I hope my possibly partial answer won't get me jumped, but I have found it incredibly helpful in many situations like yours to locate the term with the appropriate semantics on Wikipedia in a language I speak, which can often times disambiguate it better than a dictionary and provide examples for its use within the article. It worked well for me in many cases where I was unsure which of the many translation for an English term to use.
So, if you want the more formal term of logical implication, or any very specific concept, I navigate to the appropriate page in any of the other languages I speak (I speak five languages and some terms I only know in one of them) and then simply choose the language in which I really want to understand the term and its use, plus surrounding context.
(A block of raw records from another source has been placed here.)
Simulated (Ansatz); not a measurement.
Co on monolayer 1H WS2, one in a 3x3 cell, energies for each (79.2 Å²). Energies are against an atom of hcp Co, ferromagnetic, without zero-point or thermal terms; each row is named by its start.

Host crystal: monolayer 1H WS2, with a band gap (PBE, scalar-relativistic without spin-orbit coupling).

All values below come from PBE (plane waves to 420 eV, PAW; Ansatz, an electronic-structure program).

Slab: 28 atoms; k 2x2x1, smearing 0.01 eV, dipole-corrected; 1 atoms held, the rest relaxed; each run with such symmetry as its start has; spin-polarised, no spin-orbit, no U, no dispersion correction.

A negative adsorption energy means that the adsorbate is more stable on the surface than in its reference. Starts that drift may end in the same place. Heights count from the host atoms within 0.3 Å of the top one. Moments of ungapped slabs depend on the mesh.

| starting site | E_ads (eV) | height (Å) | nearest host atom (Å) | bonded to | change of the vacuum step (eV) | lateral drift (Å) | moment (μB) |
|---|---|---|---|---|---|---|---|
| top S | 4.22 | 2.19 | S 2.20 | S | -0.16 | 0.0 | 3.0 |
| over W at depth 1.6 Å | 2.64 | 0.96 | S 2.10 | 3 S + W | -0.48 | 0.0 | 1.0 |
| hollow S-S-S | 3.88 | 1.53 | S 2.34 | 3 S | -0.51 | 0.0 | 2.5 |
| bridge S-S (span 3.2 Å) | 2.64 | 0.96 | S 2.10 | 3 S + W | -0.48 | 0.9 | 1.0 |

The page https://en.wikipedia.org/wiki/Material_conditional brought me to the Japanese term 論理包含. That's the noun for the concept, though, as a regular dictionary can then verify for you, but you are a lot closer. You can then see the various ways in which the concept is conveyed and look for which verbs are used to express the transitive relationship. Thus, further down the article you will find:
P ⇒ Q(P implies Q、P は Q を包含する)
This way, you can disambiguate the term and find the precise concept in a language you are more comfortable with first. If you just type "implies" in a dictionary then it will look up all other ways in which it is used, not just the one semantic you are trying to describe. There are other, similar terms, such as "indicative conditional" and specifying the precise meaning you want to convey in such an exact manner goes beyond most dictionaries. I am still learning Japanese, but because I am a PhD student I need a lot of technical terms like the one above for which a simple dictionary usually yields the wrong term or I do not know which one to use. I had just read the Japanese article about Boolean logic so I just had to contribute this answer when I saw this question about "implication".
I think this might also be a helpful answer because you asked for an answer without kanji. The nice thing is that virtually all Japanese Wikipedia pages have the kanji and its reading in hiragana in the first sentence with the term, so this might be a good way to satisfy your request:
論理包含(ろんりほうがん、含意(がんい)、内含、英: implication、IMP)は ...
If you are saying that something "means" or is equivalent with something then the simple 意味【いみ】as the other replies have explained much better looks like a more fitting choice. But if it's really important to be precise about it and say something like an animal being a shiba implies that it is a dog (but not the other way around, as would be a logical equivalence) then this might be of interest to you and others looking for ways to express actual implication. I might have misinterpreted your question, but it sounded a little like you were unsatisfied with the term "A means B" because you wanted to express something more akin to formal implication of this sort, so I hope this does not confuse and adds a meaningful addition to the other answers.
If you are looking for something with more informal nuance of "hint at" it seems the verb "ほのめかす" conveys that. Then there is also 示唆【しさ】する which is more formal to the level of something that would be used to express implication in an article. In the concrete context you provide the former does not fit, but you would probably use it in a context where you want to say that something is not expressly stated but should be read as "reading between the lines". It depends on what kind of "implies" you mean and although your example narrows down which ones you mean, we all sometimes forget all the different contexts in which we use the same word in English but actually convey a subtly different context.
If you want to draw more attention to something "denoting/exemplifying/showing" something else I think the verb 示【しめ】す can be used. This way you can express something like "His title showed/implied his knowledge in the field." as opposed to simply "means" to convey that something has an implication beyond its immediate meaning/definition as you seemed to try to do.